Wednesday, September 26, 2007

About Crinolines


In the late 1850s and into the 1860s the fashion for very wide skirts led to the invention of the crinoline, which was a hooped cage contraption that allowed skirts to be made very full without the extra weight of many petticoats. At their extreme extent the hems of skirts measured as much as ten yards, according to a contemporary. Most men found this female fashion ridiculous, and many joked about its absurdity, at least until they got used to it.
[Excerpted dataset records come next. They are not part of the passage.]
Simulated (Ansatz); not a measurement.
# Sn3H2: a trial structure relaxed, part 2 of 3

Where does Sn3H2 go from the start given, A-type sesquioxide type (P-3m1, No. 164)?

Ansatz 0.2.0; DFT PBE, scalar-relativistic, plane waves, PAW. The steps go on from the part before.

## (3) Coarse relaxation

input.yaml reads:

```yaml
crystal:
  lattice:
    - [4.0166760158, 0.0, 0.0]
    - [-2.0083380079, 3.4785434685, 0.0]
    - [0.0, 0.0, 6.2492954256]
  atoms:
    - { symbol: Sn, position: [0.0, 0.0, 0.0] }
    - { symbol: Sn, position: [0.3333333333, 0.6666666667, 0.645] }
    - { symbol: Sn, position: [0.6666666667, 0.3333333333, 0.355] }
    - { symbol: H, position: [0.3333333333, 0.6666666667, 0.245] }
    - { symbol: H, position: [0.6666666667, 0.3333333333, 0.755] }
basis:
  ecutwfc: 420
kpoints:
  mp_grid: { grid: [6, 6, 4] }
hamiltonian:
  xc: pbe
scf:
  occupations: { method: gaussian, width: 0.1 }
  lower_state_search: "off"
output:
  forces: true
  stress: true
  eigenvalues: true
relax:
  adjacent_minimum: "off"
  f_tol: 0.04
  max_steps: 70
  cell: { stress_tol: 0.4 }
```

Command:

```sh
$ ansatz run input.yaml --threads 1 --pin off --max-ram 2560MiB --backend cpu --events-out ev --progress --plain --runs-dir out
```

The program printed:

    The crinoline caused quite a few unexpected problems. Where only a few years before a hostess could seat two or three women on a parlor sofa, now there would be barely enough room for the skirts of one. And many a careless woman would find her skirt sweeping Victorian bric-a-brac residing on a table onto the floor. Many a fellow passenger on an omnibus, too, scowled when a full-skirted women tried to board and shove herself into a single available seat, drowning her fellow passengers in folds of material from her dress.

    There were more dangerous problems, too. The dresses could catch strong winds, and literally lift and blow their wearers off their feet, which was extremely dangerous when strolling near cliffs or high walls. Sometimes the hooped petticoats of pedestrians would get entangled in the wheels of passing coaches or carriages, causing messy or injurious accidents. Women who fell into water were often dragged down by the weight of the yardage in their skirts, drowning before they could be rescued.

    Fire, too, was a big hazard, especially in an age of oil lamps, candles, and wood stoves. Many skirts were made of highly flammable materials and would swiftly catch fire should a skirt get caught too near an open flame while the wearer tried to lean in to cook or stoke a fire in the fireplace. A terrible disaster occurred on December 8, 1863, when 2000 women were burnt to death in a cathedral in Santiago, Chile, because the vast quantities of materials in their skirts added to feed the flames.

    "Take what precautions we may against fire, so long as the hoop is worn, life is never safe. All are living under a sentence of death which may occur unexpectedly in the most appalling form," wrote a commentator in London's The Illustrated News of the World in 1863.